I am a sports jock and have always taken interest in it. I have participated in school sports even from the very 1st grade. I play football quite well. I am in the school's football team as well. But it is not only football that I play, I tend to play any sport that I get a chance.

For this year's sports, a friend of mine gave his name for javelin throw. I accompanied him to his practice where I tried playing it as well. I quite enjoyed it and somehow my friend convinced me to give my name for javelin throw in the sport's day.

I take every sport seriously. I try my best to play well and so I could not take this casually. I started practicing for javelin throw. A game is not just learning to play on the field, there is a lot theory behind it. Understanding and applying it, is very important to perfect a game.

I had to do the same with javelin throw. Field practice would be perfect only if I could master the theoretical concept. So, I started finding out information about this sport. There was science to it and I read all available information with great interest. I came to know about the spear and quite a number of tips about the game, but I could not get the answer to the question that bothered me the most.

While practicing on field, I at times found it difficult to manage during wind and I also had no idea about the angle of projection. The question that I was trying to find was that to what extent the angle of projection of spear during javelin throw and wind speed acting in horizontal direction as that of the projection of the spear, affect the range of the projectile.

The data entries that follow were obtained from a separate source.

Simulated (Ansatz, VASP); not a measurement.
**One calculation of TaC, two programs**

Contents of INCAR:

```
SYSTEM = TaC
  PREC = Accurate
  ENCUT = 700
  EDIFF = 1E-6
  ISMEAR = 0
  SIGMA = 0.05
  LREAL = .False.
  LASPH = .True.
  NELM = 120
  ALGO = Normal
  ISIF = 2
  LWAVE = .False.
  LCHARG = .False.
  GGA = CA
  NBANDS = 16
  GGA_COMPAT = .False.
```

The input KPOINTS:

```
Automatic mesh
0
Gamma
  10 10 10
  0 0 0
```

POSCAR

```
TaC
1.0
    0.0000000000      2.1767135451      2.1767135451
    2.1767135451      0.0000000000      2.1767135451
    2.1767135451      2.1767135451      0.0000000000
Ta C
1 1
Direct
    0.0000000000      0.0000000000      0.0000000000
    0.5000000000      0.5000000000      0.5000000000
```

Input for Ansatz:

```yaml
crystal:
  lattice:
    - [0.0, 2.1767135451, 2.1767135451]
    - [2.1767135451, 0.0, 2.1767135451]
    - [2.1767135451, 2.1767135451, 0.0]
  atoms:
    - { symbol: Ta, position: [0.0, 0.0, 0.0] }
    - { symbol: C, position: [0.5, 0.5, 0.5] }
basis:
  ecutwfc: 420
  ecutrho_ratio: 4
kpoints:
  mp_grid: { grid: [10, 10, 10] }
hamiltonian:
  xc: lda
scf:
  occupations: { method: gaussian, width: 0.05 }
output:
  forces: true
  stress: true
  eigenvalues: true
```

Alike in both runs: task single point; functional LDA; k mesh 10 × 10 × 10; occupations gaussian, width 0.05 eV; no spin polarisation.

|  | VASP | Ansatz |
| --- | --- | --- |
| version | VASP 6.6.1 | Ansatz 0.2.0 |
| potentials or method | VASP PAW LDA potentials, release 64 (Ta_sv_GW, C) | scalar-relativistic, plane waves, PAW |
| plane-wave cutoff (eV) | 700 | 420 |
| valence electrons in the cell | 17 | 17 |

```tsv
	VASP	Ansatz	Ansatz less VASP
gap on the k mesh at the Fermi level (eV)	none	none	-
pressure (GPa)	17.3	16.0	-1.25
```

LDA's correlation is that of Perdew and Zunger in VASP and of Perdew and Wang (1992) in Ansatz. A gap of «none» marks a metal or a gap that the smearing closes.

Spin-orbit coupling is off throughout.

So, I have decided to research on the above stated question and this is what the IA is all about.

The main motive of this IA is to study the trajectory of Javelin throw and explore the effect of angle of projection of the throw in winning the game. As javelin is played in open field, air resistance and air current are two uncontrolled variable that may affect the game. Thus, another motive of this IA, in addition to the study of angle of projection, is to investigate the effect of wind current in a direction same as that of the direction of horizontal motion of javelin throw and that of the opposite direction as well. Finally, I will find the effect of air resistance in the trajectory of Javelin Throw.

To what extent does the angle of projection of javelin throw, wind speed acting in horizontal direction as that of the projection of javelin, and air resistance affect the range of the projectile (javelin)?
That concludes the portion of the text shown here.